The equation of the plane passing through the point $~(3,2,2)~$ is

$~a(x-3)+b(y-2)+c(z-2)=0 \longrightarrow (1)$

The plane (1) is passing through the point $~(1,0,-1).$

$\therefore~~ a(1-3)+b(0-2)+c(-1-2)=0 \\ \text{or,}~~ -2a-2b-3c=0 \\ \text{or,}~~ 2a+2b+3c=0 \longrightarrow(2)$

Since the plane is parallel to the straight line $~~\frac{x-1}{1}=\frac{y-1}{-2}=\frac{z-2}{3},$

$\therefore~a-2b+3c=0 \longrightarrow (3)$

Eliminating $~a,~b,~c~$ from (1), (2), (3) we get,

$\begin{vmatrix} x-3& y-2 & z-2 \\ 2& 2 & 3 \\ 1& -2 & 3 \\ \end{vmatrix}=0 \\ \text{or,}~~ (x-3) \begin{vmatrix} 2& 3 \\ -2& 3 \\ \end{vmatrix} -(y-2) \begin{vmatrix} 2 &3 \\ 1& 3 \\ \end{vmatrix}+(z-2)\begin{vmatrix} 2& 2 \\ 1& -2 \\ \end{vmatrix} =0 \\ \text{or,}~~ (x-3)(6+6)-(y+2)(6-3)+(z-2)(-4-2)=0 \\ \text{or,}~~ 12(x-3)-3(y-2)-6(z-2)=0 \\ \text{or,}~~ 4(x-3)-(y-2)-2(z-2)=0 \\ \text{or,}~~ 4x-12-y+2-2z+4=0 \\ \text{or,}~~ 4x-y-2z=6 \longrightarrow(4)$

$\therefore~~$ The vector equation of (4) is

$\vec{r} \cdot (4\hat{i}-\hat{j}-2\hat{k})=6,~~$ where $~~\vec{r}=x\hat{i}+y\hat{j}+z\hat{k}.$

10. Show that the lines $~\frac{x-a+d}{\alpha-\delta}=\frac{y-a}{\alpha}=\frac{z-a-d}{\alpha+\delta}~$ and $~\frac{x-b+c}{\beta-\gamma}=\frac{y-b}{\beta}=\frac{z-b-c}{\beta+\gamma}~$ are coplanar.

Solution.

$~\frac{x-a+d}{\alpha-\delta}=\frac{y-a}{\alpha}=\frac{z-a-d}{\alpha+\delta} \\ \text{or,}~~ \frac{z-(a-d)}{\alpha-\delta}=\frac{y-a}{\alpha}=\frac{z-(a+d)}{\alpha+\delta} \longrightarrow(1)$

The straight line (1) passes through the point $~A(a-d,a,a+d)~$ and is parallel to $~~\vec{p}=(\alpha-\delta)\hat{i}+\alpha\hat{j}+(\alpha+\delta)\hat{k}.$

$\frac{a-b+c}{\beta-\delta}=\frac{y-b}{\beta}=\frac{z-b-c}{\beta+\gamma} \\ \text{or,}~~ \frac{x-(b-c)}{\beta-\gamma}=\frac{y-b}{\beta}=\frac{z-(b+c)}{\beta+\gamma} \longrightarrow(2)$

Again, the straight line (2) passes through the point $~B(b-c,b,b+c)~$ and is parallel to $~\vec{q}=(\beta-\gamma)\hat{i}+\beta \hat{j}+(\beta+\gamma)\hat{k}.$

Clearly, given two straight lines are coplanar whenever $~\vec{AB},~\vec{p}~$ and $~\vec{q}~$ are coplanar.

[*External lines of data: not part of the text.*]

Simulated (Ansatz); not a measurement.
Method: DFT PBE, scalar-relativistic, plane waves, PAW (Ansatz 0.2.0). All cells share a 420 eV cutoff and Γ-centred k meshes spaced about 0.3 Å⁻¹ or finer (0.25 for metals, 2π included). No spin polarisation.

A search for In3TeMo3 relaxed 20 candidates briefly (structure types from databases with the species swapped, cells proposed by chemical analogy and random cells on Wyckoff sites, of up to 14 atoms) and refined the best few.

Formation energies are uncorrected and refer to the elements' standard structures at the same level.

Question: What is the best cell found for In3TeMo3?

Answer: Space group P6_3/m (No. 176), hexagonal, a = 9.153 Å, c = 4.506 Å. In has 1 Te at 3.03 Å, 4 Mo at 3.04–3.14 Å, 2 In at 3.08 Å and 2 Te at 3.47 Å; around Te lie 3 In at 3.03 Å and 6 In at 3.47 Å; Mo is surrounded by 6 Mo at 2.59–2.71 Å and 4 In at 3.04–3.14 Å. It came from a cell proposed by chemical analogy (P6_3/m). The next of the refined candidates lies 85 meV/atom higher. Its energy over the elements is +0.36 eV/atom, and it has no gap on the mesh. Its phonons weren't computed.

$\therefore~~ \begin{vmatrix} (b-c)-(a-d) & b-a &(b+c)-(a+d) \\ \alpha-\delta& \alpha &\alpha+\delta \\ \beta-\gamma &\beta &\beta+\gamma \\ \end{vmatrix}\\= \begin{vmatrix} d-c & b-a &c-d \\ -\delta& \alpha &\delta \\ -\gamma& \beta &\gamma \\ \end{vmatrix},~~[C_1' \rightarrow C_1-C_2,~~C_3' \rightarrow C_3-C_2]\\= \begin{vmatrix} 0& b-a & c-d \\ 0& \alpha & \delta \\ 0& \beta & \gamma \\ \end{vmatrix}=0 \\ \therefore~~[\vec{AB}~~ \vec{p}~~\vec{q}]=0.$

$\therefore~~ ~\vec{AB},~\vec{p},~\vec{q}~$ are coplanar and hence the result follows.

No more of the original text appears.